20th-century music styles {tone row} {twelve-tone technique}| {12-tone technique} {basic series} can place the twelve octave tones and half tones in sequence, with no repetition, so all twelve notes have equal representation. The same intervals separate the twelve tones. The twelve tones have no special relations, and so no dissonance, consonance, or tonality. Tone rows can be original series, its inversion, its reverse, or inversion of reverse. Whole tone row can rise or fall by any pitch amount {transposition, tone row}. Tone-row notes can change to octave higher or lower. Tone-row tones can simultaneously sound in chords or counterpoint.
Renaissance choral singing {a capella}| can use no instruments except voices.
Musicians can play antiphon parts simultaneously {a tutti}.
Baroque recitation style {arioso} used more melody than before.
The twelve octave tones can have no dissonance, consonance, or tonality {atonal}|.
Repeated figures {basso ostinado} can have ground bass.
Baroque style can use extended melodic periods {bel canto}|.
Renaissance choral singing {bicinium} can use paired voices.
13th=century music {chase, music} {cacia} can repeat melody in phrase middle or use incomplete repeated phrases.
Works can have end sections {cadenza}| {cadence}. Common cadenzas are progressions from dominant or dominant seventh chord to tonic chord.
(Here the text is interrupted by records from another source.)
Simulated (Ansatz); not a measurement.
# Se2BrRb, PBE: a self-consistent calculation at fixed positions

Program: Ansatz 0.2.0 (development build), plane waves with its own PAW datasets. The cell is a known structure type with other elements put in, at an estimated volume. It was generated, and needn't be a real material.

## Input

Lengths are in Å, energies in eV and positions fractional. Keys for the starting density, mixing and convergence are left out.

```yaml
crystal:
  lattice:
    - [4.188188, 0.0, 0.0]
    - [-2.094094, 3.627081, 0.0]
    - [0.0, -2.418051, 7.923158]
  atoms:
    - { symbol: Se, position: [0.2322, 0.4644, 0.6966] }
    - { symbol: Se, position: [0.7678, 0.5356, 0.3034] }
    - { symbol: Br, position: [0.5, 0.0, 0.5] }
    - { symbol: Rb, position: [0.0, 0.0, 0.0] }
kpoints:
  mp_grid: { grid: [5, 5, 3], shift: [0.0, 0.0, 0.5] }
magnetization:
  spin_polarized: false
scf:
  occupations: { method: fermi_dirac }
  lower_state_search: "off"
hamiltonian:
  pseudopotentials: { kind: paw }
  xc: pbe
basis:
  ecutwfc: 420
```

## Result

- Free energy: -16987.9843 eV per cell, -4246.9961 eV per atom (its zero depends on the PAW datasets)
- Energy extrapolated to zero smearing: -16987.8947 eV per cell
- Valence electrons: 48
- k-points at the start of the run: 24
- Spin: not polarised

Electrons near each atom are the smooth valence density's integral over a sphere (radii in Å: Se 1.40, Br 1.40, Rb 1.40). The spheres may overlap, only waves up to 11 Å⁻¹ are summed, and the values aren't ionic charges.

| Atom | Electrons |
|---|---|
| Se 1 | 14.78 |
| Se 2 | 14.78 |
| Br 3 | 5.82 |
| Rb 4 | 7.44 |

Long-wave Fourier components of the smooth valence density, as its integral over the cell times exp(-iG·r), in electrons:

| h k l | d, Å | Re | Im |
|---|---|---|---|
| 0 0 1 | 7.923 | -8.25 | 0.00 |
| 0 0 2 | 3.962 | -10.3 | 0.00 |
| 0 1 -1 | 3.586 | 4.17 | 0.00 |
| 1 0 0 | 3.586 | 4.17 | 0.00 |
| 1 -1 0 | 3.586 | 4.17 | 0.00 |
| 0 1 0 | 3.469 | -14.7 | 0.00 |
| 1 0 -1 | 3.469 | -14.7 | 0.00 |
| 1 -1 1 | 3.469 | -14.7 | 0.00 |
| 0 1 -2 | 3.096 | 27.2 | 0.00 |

Dissonance between notes causes beat frequency {chromaticism}|. In chromaticism, leading tones point toward tonic. Chromaticism began with Bach. Mozart, Beethoven, and Chopin used it. Wagner's Tristan und Isolde uses chromaticism.
Long melisma {coda}| {caudae} can extend syllables.
Sopranos began singing without words in 17th century Italy {coloratura}|.
Harmony rose as melody fell or harmony fell as melody rose, until they met at same tone {contrary organum}.
Melody and harmony can have equal loudness {counterpoint}|.
Mannerist phrases {cross-relation} can use two tones, separated by a halftone, sung one after the other, while instruments play antiphon parts simultaneously {a tutti, Mannerism}.
Gregorian chants can have a second part above {descant}.
12th century Catholic Church music {descant style} {modified counterpoint style} {organum purum} used one, two, or three harmony notes {duplum} for each melody note. Melody was in range lower middle. A 12th century French style used two independent melodies, one moving up and the other down, with fourth, fifth, or octave intervals between simultaneous notes.
Chords can sound tense or harsh {dissonance, chord}, such as intervals major second, minor seventh, minor second, major seventh, diminished fifth, and augmented fourth. In dissonance, interval root becomes unstable. Dissonance decreases at higher frequencies, because critical bands are smaller.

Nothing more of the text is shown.